Zambia: Iconic Zimbabwean musician Thomas Mapfumo calls for Pilato’s immediate release

Legendary and revolutionary Zimbabwean musician, Thomas Mapfumo, has joined global calls to demand freedom and justice for Zambian musician and activist, Pilato aka Fumba Chama, ahead of his bail verdict tomorrow.

Zimbabwean pop star Thomas Mapfumo, a hero of Zimbabwe’s liberation struggle.


To down the video message and photos of Mapfumo click here

Mapfumo, affectionately known as the Lion of Zimbabwe, has produced hits such as Hatidi Politics, in which he reminds politicians not to take the electorate for granted, and he continues to enjoy a huge fanbase across the globe for his energetic chimurenga music.

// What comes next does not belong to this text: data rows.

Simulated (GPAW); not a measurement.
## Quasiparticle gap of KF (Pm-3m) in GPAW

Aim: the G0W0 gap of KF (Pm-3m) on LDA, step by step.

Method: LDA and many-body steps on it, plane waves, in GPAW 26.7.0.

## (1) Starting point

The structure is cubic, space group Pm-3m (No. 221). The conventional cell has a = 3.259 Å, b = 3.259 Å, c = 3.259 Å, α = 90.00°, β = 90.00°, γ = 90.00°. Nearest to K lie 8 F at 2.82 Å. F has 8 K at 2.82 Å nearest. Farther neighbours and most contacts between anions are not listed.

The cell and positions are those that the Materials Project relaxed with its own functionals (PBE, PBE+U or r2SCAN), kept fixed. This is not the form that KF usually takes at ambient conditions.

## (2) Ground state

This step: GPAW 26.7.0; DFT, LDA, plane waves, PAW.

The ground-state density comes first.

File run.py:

Pilato was jailed on trumped up charges connected to his participation in a peaceful protest in September 2017 with other five fellow activists.

“The Zambian government is targeting people like Pilato because they arestanding up and demanding accountability from their government,” said Thomas Mapfumo.

“Pilato is a victim of a government that is trying to consolidate its base through the limiting of freedom of expression and in this case artistic expression. He is not a criminal. Instead of targeting criminals who are eroding state institutions, they are using him as a scapegoat. He must be released immediately and unconditionally.”
Pilato was arrested at Kenneth Kaunda International Airport on 16 May on his return home after spending four months in Johannesburg, South Africa.

He left Zambia in early January after receiving threats in response to his song Koswe Mumpoto (rat in the pot), which was interpreted as criticising President Edgar Lungu and his ruling Patriotic Front (PF) ministers.
In September 2017, Pilato aka Fumba Chama and five other activists, Lewis Mwape, Laura Miti, Sean Enock Tembo, Bornwell Mwewa, and Mika Mwambazi staged a peaceful protest outside Parliament demanding accountability for the procurement of 42 fire trucks at a cost of 42 million USD. The cost of the trucks was widely seen as exorbitant by the general Zambian population.

The six activists were arrested and beaten. They were later released on bail pending trial. The court appearances only began in 2018. However, since he fled the country, Pilato was not able to appear in court with fellow activists. As a result, an arrest warrant was issued in his name, but it is being contested as having been issued irregularly.

The six were prosecuted on 17 May for the protest, with Pilato remanded in custody to 21 May when the judge will give a verdict on whether he skipped bail. All the six-accused pleaded not guilty when they appeared in court on 17 May.

“The Zambian government is targeting musicians like Pilato and  activists to clearly send a chilling message that any dissenting view will not be tolerated. In participating in this protest these individuals have done absolutely nothing wrong – they are certainly not criminals,” said the legendary musician. 


Thomas “Mukanya” Mapfumo was born in Marondera, Zimbabwe in 1945. When Zimbabwe became independent in 1980, he shared the stage with the Jamaican reggae legend Bob Marley at Rufaro Stadium. He has since shared the stage with other international acts such as Sir Elton John.

Mapfumo is a politically conscious musician and he dislikes abuse of power and corruption. He has sung about the struggles of poor people at the hands politicians who have been charged with managing their wealth, but often abusing it. He was jailed by the colonial regime for his hard-hitting lyrics against the repressive colonial regime during Zimbabwe’s liberation struggle. He fled Zimbabwe in 2004 under intense persecution from the then Robert Mugabe led regime. Mapfumo’s songs were banned on national radio as they were deemed too critical of the government.